There’s also potential for dividend payouts to increase over the coming years, making it a promising prospect for income-oriented investors.
Overview of Itaú Unibanco and Latin American Banking
In the Latin American banking scene, particularly in Brazil, Itaú stands out as the main traditional bank (excluding digital ones like Nu Holdings (NYSE:NU)). The sector is dominated by state-owned giants Banco do Brasil (OTC:BDORY) and Caixa Econômica Federal, along with private players Bradesco (NYSE:BBD) and Santander Brasil (NYSE:BSBR).

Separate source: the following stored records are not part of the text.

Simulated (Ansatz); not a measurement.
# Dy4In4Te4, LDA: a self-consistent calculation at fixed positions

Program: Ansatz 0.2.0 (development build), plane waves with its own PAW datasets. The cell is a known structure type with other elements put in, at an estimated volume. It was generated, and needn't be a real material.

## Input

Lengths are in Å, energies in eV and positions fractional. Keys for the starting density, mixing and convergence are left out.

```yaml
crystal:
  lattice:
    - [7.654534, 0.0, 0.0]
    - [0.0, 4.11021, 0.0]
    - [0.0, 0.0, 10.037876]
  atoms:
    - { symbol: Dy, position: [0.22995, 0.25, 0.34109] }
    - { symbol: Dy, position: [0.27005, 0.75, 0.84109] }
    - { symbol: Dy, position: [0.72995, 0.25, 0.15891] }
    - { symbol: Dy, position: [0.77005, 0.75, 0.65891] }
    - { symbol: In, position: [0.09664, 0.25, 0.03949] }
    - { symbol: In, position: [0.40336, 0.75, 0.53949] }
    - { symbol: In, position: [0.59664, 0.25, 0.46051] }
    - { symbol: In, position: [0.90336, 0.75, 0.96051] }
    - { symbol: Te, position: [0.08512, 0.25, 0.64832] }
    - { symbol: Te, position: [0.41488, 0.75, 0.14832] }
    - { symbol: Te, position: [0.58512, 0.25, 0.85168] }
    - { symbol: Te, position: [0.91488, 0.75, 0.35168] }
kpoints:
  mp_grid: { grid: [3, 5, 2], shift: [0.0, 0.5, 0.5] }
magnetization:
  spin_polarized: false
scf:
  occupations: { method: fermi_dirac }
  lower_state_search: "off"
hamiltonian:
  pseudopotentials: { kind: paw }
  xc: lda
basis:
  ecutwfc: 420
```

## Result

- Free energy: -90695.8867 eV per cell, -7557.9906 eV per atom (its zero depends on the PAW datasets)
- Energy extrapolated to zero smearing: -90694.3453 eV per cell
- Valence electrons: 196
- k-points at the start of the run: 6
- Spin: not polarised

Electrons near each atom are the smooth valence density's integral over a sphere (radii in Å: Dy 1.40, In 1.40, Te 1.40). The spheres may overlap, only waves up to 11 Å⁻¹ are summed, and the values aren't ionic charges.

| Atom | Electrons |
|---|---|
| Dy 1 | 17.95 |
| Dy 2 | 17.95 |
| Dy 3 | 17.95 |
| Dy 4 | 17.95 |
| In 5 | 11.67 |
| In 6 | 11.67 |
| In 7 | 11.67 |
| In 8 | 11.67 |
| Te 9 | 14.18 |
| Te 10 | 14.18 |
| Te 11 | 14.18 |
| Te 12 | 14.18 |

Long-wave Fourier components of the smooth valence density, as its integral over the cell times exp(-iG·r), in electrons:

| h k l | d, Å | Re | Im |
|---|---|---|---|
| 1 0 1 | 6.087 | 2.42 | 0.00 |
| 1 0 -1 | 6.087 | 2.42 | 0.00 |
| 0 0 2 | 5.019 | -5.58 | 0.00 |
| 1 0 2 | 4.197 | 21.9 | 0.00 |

While they all compete, each bank has its niche. Itaú, for example, caters more to high-income clients. One of Itaú’s key strengths is the quality of its assets, a testament to its diversified approach. In terms of products, Brazil accounts for more than 80% of the bank’s assets, while the rest are spread across Latin America.
Recently, the Brazilian banking scene has faced a pronounced credit growth slowdown, impacting ITUB’s performance. Meanwhile, rising delinquency levels have created a tense situation, weighing on bank stocks.
Despite these macro headwinds, Itaú’s fundamentals have remained robust. However, these challenges have been the main reason behind the underperformance of ITUB shares this year.
Where ITUB Stock Stands Out
Putting Itaú’s strong fundamentals into numbers, let’s start with its impressive ROE. Itaú’s reported an ROE of 21.9%, which matches Banco do Brasil at 21.7% and outshines its private peers such as Santander Brasil and Bradesco, whose yearly ROEs were 14.1% and 10.4%, respectively.
This efficiency has been achieved through a blend of cost reductions and branch closures, as well as the optimization of new revenue streams. These new sources have come from the bank’s super app, enhanced cross-selling and up-selling, and an app focused on small and medium-sized businesses.
Currently, Itaú’s efficiency ratio is 38.3%, down from 40.3% in the first quarter of 2023. A lower ratio indicates higher efficiency for the bank.
Another highlight of Itaú’s is its high-quality credit, backed by robust management. Its 90-day delinquency rate (NPL 90+) is at 2.7%, better than its peers and much stronger than digital banks like Nu Holdings, which has a delinquency rate of 6.3%. This low default rate reflects the bank’s selective approach to client expansion. From December 2022 to December 2023, the Corporate portfolio grew by 8%, whereas the Individual portfolio grew by 4%.
Finally, Itaú trades at a price-to-book ratio of 1.6x, higher than the industry average of 1.1x. This premium, in my view, reflects the bank’s efficiency, especially compared to other incumbents. Yet, it’s much more discounted than Nu Holdings’ P/B of 8.7x, which boasts a very aggressive growth profile.
ITUB’s Dividend Potential
Considering Itaú’s ability to maintain an ROE above 20%, even during periods of credit retraction in Brazil, its organic capital generation has stayed strong. In 2023, Itaú Unibanco paid R$21.5 billion in dividends and interest on capital, resulting in a payout ratio of 60.3% and a yield of 3.2%—not exactly eye-catching compared to a 10-year treasury yield of 4.4%.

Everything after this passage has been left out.